A Handbook to the Works of Browning (6th ed.) eBook

This eBook from the Gutenberg Project consists of approximately 488 pages of information about A Handbook to the Works of Browning (6th ed.).

A Handbook to the Works of Browning (6th ed.) eBook

This eBook from the Gutenberg Project consists of approximately 488 pages of information about A Handbook to the Works of Browning (6th ed.).

In “Apollo and the Fates” the fanciful, or rather fantastic element preponderates.  It represents Apollo as descending into the realms of darkness and pleading with the Fate Sisters for the life of Admetus, the thread of which Atropos is about to clip; and shows how he obtained for him a conditional reprieve by intoxicating the sisters with wine.  The sequel to this incident has been given in Mr. Browning’s transcript from “Alkestis”; and the present poem is introduced by references to that work of Euripides, to the “Eumenides” of AEschylus and to Homer’s “Hymn to Mercury”:  the general sense of the passages indicated being this:—­

Euripides.—­“Admetus—­whom, cheating the fates, I saved from death.”

AEschylus (to Apollo).—­“Aye, such were your feats in the house of Pheres, where you persuaded the fates to make a mortal immortal:  you it was destroyed the ancient arrangement and deceived the goddesses with wine.”

Homer.—­“The Fates are three virgin sisters,—­winged and white-haired,—­dwelling below Parnassus:  they feed on honey, and so get drunk, and readily tell the truth.  If deprived of it they delude.”

Mr. Browning, however, varies the legend, first by making the Fates find truth in the fumes of wine; and, secondly, by assuming that they never knew an inspiring drunkenness until they tasted it:  profoundly intoxicating as their (fermented) honey must have been.

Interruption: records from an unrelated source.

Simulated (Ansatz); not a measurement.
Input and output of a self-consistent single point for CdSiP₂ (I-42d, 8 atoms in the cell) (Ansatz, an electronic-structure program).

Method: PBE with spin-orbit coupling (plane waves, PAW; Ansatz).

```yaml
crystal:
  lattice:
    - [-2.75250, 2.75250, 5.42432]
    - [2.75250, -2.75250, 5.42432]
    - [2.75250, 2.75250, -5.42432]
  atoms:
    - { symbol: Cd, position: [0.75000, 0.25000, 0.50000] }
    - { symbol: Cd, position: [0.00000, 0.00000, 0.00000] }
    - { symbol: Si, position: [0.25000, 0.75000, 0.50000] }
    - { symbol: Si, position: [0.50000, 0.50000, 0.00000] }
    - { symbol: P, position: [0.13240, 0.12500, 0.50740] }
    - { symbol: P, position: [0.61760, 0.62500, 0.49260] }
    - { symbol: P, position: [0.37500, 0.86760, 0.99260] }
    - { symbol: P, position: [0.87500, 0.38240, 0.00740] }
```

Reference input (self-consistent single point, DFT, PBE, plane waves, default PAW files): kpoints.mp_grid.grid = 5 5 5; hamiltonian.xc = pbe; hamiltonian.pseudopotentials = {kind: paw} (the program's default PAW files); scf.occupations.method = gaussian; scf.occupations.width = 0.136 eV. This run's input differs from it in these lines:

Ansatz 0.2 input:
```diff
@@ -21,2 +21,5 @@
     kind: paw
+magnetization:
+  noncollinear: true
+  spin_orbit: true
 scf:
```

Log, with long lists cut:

Apollo urges his request that Admetus, now threatened with premature death, may live out the appointed seventy years.  The Fates retort on him by exclamations on the worthlessness of such a boon.  They enumerate the follies and miseries which beset the successive stages of man’s earthly career, and maintain that its only brightness lies in the delusive sunshine, the glamour of hope, with which he (Apollo) gilds it.  Apollo owns that human happiness may rest upon illusion, but undertakes to show that man holds the magic within himself; and to that end persuades the sisters to drain a bowl of wine which he has brought with him.  In the moment’s intoxication the scales fall from their eyes, and they see that life is good.  They see that if its earlier course means conflict, old age is its recorded victory.  They see it enriched by the joys which are only remembered as by the good which only might have been.  They praise the Actual and still more the Potential—­the infinite possibilities to which Man is born and which imagination alone can anticipate; and joining hands with Apollo in a delirious dance, proclaim the discovery of the lost secret:  Fancy compounded with Fact.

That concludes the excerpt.